Pension Drawdown Receives A Boost To Income Limits From March 2013

26 Jan

Pensioners in drawdown will be able to take an increased income from 26 March 2013.

The Government surprised many in the Autumn Statement, the maximum drawdown limit on income that can be taken in capped drawdown was increased from 100% back to the 120% level. However, investors currently in a drawdown year will remain on the 100% GAD rate until their new drawdown year starts. 

Drawdown allows retirees to keep their pension fund invested and take an income from it each year. The amount of income that can be taken from an income drawdown policy is based on calculations made by the Government Actuary’s Department (GAD), known as GAD rates.

These GAD rates are linked to the annuity rates offered by insurance companies, which have fallen dramatically. This meant that drawdown income falls and so the government decided to decrease the amount of income that could be taken from 120% of the GAD rate to 100%.

The last few years have been difficult for many drawdown clients and some may be tempted to simply push income back up to the maximum 120% as soon as allowed.


However, it is important to tread with caution. Taking maximum income each year runs an increased risk of quickly eroding capital. Investors must consider, if this is the case their ‘capacity for loss’. This is so clients can cope with any nasty surprises.

Drawdown members are facing unprecedented times, with many seeing their income drop by over 40%. The reduction in the maximum allowable income was not the only reason behind this drastic fall. Pushing income back up to 120% of GAD rates would only cut the income drop to a ‘mere’ 20% or so.

The cause was a combination of many factors – 

Low gilt yields played a part, as did the high income levels some people were stripping out of their drawdown pots. Taking 120% each and every year means people need high investment returns to maintain that income. This is  where the client’s capacity for loss becomes crucial.

A client’s capacity for loss (their ability to absorb falls in the value of their investment and associated pension income, is a key focus. This needs to be considered separately from attitude to investments and their associated potential risks.

There are two things to consider. One is around the type of investment needed to try to achieve a higher yearly return and how this fits with a client’s attitude to investment risk; and their capacity for potential losses.

Bare cupboard (cartoon) - Income drawdown: the pension that could leave you penniless

Investment performance, risk and volatility suitability and portfolio stress testing must be reviewed (in my opinion) on a regular basis, taking into account changes in the customer’s health and personal life, as well as what has happened to their pension and other investments. In that way clients are more likely to understand, and be able to deal with, any drops in income and the portfolio can be managed and adjusted as required.

I believe income drawdown is undoubtedly a good contract which can be hugely beneficial for some clients.

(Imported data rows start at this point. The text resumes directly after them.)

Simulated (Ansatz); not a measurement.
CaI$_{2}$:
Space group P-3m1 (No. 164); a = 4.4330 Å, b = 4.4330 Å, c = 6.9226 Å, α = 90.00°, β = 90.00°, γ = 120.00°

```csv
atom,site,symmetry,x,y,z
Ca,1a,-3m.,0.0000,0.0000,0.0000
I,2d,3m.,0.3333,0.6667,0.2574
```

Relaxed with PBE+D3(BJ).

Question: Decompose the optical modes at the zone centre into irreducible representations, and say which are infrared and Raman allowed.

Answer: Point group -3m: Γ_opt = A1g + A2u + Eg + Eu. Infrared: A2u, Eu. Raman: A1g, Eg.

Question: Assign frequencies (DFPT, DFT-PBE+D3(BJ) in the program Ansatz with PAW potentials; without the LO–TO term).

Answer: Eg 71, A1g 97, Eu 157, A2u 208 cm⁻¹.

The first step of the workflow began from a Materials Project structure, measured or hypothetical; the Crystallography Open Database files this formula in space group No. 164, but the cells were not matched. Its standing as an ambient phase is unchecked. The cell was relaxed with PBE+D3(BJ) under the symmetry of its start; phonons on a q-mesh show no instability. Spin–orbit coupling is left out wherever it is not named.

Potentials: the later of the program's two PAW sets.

Recent history has shown that drawing 120% income comes with repercussions – higher investment returns are needed to maintain that income, and, for most clients, investments have simply not achieved these high hurdle rates over the last five years.

Relying on critical yields to work out whether investment returns are acceptable is unlikely to be a good strategy. Instead, using some form of cash flow modelling along with regular scrutiny of whether a lifetime annuity or investment linked annuity may be more suitable, could pay dividends for both adviser and client.

A possible strategy is to take an income no more than the natural yield generated from the underlying investments is the optimum way to protect a drawdown fund over time.